On April 10, Microsoft announced it would be pausing new purchases of carbon credits. This is the market’s majority buyer.
Even before Microsoft’s announcement, there were too many suppliers in the space and not enough demand to absorb them. We expect pivots, bankruptcies, and company shutdowns in this space to accelerate through the year.
The trend of major tech companies buying offsets was, in our view, always temporary. These companies are making advances in AI training efficiency and data center optimization that have material cost benefits, with some contracting large clean energy loads for energy supply stability. There are, in other words, emissions-reducing activities that are not primarily climate-motivated.
The removal models that remain viable going forward will have a clear case for co-benefits: a marketable product aside from carbon credits, though carbon credits may serve as a revenue layer on top. In the near term, direct air capture (DAC) and ocean-based removals are likely to suffer the most, while soil-based and biochar approaches can argue an agricultural yield increase.
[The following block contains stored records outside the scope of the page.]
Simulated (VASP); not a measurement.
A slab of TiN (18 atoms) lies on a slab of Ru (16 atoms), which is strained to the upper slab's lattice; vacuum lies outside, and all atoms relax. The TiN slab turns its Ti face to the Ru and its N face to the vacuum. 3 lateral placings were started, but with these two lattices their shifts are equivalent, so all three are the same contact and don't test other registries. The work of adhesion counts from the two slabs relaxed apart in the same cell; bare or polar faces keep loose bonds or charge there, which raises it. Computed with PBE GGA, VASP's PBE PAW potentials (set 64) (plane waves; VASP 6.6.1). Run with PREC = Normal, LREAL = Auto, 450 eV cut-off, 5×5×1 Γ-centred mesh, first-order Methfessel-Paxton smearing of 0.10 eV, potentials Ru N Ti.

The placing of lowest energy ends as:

We Called This in January 2025
We have stated since January 2025 that the carbon removals market, though at that time trending upward in terms of investments, was simply over-supplied, and that demand would not be strong enough to sustain the number of suppliers entering the space.

January 2025 prediction from Cleantech Group’s Annual Outlook Webinar
By the end of 2025, this was not bearing out in terms of investment dollars, but was in terms of deal count. As put forward in our 2026 annual outlook, the heavy concentration of purchases attributable to Microsoft was too much of a single point of failure in an already fragile sector.

January 2026 prediction from Cleantech Group’s Annual Outlook Webinar
(note: the two charts above use a different method—the first excludes deals >$350M)
Microsoft Was More Than a Buyer — It Was the Market’s Foundation
Microsoft, responsible for 80-90% of carbon removal purchases according to CDR.fyi, was the market’s pillar. It should not be overlooked that Microsoft’s involvement in carbon removals was more than a financial underpinning — it was perhaps the single most important contributor to the development of a common language and de facto standards in the space. The learnings from this wave of Microsoft purchases set a framework for any future revival. Nonetheless, without the market’s main customer purchasing, and with a low likelihood of a policy push in the U.S. to motivate more corporate offsetting, we expect this to accelerate what was already going to be a year of company failures in carbon removals.
It is unlikely that other large tech companies can step in to fill the void. A key underpinning of Microsoft’s motivation to purchase carbon credits was its intention to be carbon negative by 2030 and remove historical emissions by 2050 — a unique ambition. And while emissions in the U.S. are almost certain to rise in the near term from AI data centers, renewables, storage, and efficiency of AI operations are all going to be high-priority items for AI hyperscalers.
Recent major movements — including Microsoft’s power purchase agreement (PPA) with Constellation, which will partially reopen Three Mile Island, Google partnering with Form Energy for 30 gigawatt hours of storage in Minnesota, and Google’s claim of a 33x reduction in the energy cost of AI queries in one year — are all evidence of emissions-reducing activities more likely motivated by cost reduction and energy supply stability than climate.